You can produce a new JMP data table that is a subset of all rows and columns, only highlighted rows and columns, or randomly selected rows from the active JMP data table.
To create a subset
1. Select Tables > Subset.
Figure 6.2 The Subset Window
2. Specify the content that you want to subset. Select any combination of the following:
– Subset by (the levels within selected columns)
– Rows (all, selected, or random)
– Columns (all or selected)
3. Customize your subset table further using the additional options.
4. Click OK to create the subset table.
Subset by
Subsets by the levels of a column. Select Subset by and then select the columns that you want to categorize for the subset.
Consider the fact that many new data tables might be created. A new data table appears for each level of the column that you specified in the Subset window.
All Rows
Creates a subset table that contains all rows from the active table.
Selected Rows
Creates a subset table that contains only the selected rows from the active table. Selected by default.
Random - sampling rate
Creates a subset table whose data is a random proportion of the active data table. Enter the proportion of the sample that you want in the text box. For example, if you want a random 50% of the data to be included in the new table, enter 0.5 in the text box.
Random - sample size
Creates a subset table whose data is a random sample of the active data table. Enter the size of the sample that you want in the text box. For example, if you want 16 random rows to be included in the new table, enter 16 into the text box.
If you select a random sample that is the entire source table, the result is a random shuffle of the rows of the data table. If you specify columns to stratify, the result is a random shuffle of each of the rows for each group. See Stratified Subsets.
All columns
Creates a subset table that contains all columns from the active table. Selected by default.
Selected columns
Creates a subset table that contains only the selected columns from the active table.
Keep by columns
Retains the column that you subsetted by in the output data tables.
Output table name
Specifies the name of the subset table.
Link to original data table
Links the subset table to the original table. When you change values in one table, the other table is updated.
Copy formula
Includes formulas from the original table in the output columns. Include all columns needed for the calculation of the formula. Selected by default.
Suppress formula evaluation
Prevents JMP from evaluating columns’ formulas when the new table is created. Selected by default.
Save Default Options
Saves your current settings.
Note: Save Default Options only saves the settings for Selected Rows, Selected Columns, Linked to original data table, Copy formula, and Suppress formula evaluation.
Keep dialog open
Keeps the Subset window open after you click OK.
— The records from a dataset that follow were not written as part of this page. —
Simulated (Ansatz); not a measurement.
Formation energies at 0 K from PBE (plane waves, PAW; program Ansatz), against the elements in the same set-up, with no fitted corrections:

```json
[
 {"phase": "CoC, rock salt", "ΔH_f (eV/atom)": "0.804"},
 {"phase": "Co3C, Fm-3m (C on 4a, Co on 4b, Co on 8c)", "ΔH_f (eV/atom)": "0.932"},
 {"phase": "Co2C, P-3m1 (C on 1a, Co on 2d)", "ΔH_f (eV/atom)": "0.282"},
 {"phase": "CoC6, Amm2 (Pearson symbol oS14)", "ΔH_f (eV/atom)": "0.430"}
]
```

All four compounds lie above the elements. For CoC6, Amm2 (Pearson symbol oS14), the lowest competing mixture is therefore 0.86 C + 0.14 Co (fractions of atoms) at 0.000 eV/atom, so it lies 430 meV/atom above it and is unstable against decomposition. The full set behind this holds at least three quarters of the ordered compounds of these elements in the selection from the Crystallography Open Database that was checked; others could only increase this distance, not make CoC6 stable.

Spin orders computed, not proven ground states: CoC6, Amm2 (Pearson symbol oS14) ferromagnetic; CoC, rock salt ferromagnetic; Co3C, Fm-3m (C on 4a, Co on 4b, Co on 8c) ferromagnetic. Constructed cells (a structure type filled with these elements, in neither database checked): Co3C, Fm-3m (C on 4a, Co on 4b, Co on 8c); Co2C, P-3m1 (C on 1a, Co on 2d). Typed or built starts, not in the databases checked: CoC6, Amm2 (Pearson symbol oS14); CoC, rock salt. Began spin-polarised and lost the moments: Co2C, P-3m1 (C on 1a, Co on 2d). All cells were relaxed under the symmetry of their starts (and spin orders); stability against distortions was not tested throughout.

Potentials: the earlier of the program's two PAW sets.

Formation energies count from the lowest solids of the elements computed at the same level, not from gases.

Save Script to Source Table
Saves a script to the original data table that enables you to subset the data again using the same settings.
Auto Refresh
Automatically refreshes the table Preview. If the Preview takes too much time to complete, you can deselect this option and click the Refresh button . Selected by default.
Preview with Random Subset
Select this option for very large tables that can cause delays as the Preview pane is refreshed. Deselected by default.
In the JMP Subset window, if you specify a sample size and add stratification columns, the sample size represents the size per stratum, rather than the size of the whole subset.
Figure 6.3 Stratified Subsets
For stratified random samples with a specified sample size, two columns can be saved: Selection Probability and Sampling Weight. Check the corresponding check box to save these columns.